Note that the fact that an RPS is a bad idea doesn’t necessarily mean that government investment in R&D for renewables is unwise — such investments are responses to identifiable market failures. But an RPS would be a poor remedy for those failures.
#2 Preempting the EPA
The Environmental Protection Agency (EPA) has some authority under existing laws to regulate greenhouse gases. The Supreme Court definitively established this in its famous Massachusetts v. EPA decision in 2007. Under President Obama, the agency has already started regulating greenhouse gas emissions from cars and trucks, and is moving towards regulating emissions from so-called “stationary” sources, power and industrial facilities. If Congress fails to act on climate, the EPA will continue down this path.
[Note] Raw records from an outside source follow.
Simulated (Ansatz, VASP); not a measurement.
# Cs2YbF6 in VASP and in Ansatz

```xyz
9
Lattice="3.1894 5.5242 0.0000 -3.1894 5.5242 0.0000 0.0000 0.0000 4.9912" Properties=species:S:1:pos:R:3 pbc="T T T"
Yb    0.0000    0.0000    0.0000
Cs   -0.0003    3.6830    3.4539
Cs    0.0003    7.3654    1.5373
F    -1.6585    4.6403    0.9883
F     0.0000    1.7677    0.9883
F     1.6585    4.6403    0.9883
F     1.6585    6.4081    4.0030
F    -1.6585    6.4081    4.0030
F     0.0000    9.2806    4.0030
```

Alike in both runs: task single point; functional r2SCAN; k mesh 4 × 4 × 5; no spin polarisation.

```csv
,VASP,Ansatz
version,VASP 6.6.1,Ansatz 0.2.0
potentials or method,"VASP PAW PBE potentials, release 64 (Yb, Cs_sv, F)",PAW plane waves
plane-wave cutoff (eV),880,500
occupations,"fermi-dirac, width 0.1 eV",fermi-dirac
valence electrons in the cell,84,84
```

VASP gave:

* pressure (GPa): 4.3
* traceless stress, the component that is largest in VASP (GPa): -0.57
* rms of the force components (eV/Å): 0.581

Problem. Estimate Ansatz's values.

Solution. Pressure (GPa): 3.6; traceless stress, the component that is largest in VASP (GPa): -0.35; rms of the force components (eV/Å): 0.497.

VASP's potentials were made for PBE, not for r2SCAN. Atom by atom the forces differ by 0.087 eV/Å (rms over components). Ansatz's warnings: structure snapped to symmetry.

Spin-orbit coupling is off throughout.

If Congress does pass a new law, how should that law deal with the existing EPA authority? The majority (though not consensus) view on the Hill appears to be that new legislation should preempt this authority. Waxman-Markey would explicitly remove the EPA’s authority under the Clean Air Act to regulate greenhouse gases from stationary sources (but would leave regulation of vehicles intact). Preliminary indications are that the Senate bill would do the same.
Many environmental groups oppose this preemption, claiming that EPA authority is needed in case the climate law does not go far enough. Again, this doesn’t make sense. First, EPA authority isn’t a kind of reserve power, to be used only when a new law appears inadequate. If Congress passes a new climate law but leaves existing EPA authority intact, the EPA will still be legally required to regulate greenhouse gases. Waiting to see if the new climate bill is “good enough” before taking action won’t work: the Bush EPA advanced similar arguments in Massachusetts v. EPA and lost. In other words, preempting the EPA isn’t like discarding a useful tool — it’s like turning off a machine. New climate legislation is a better machine.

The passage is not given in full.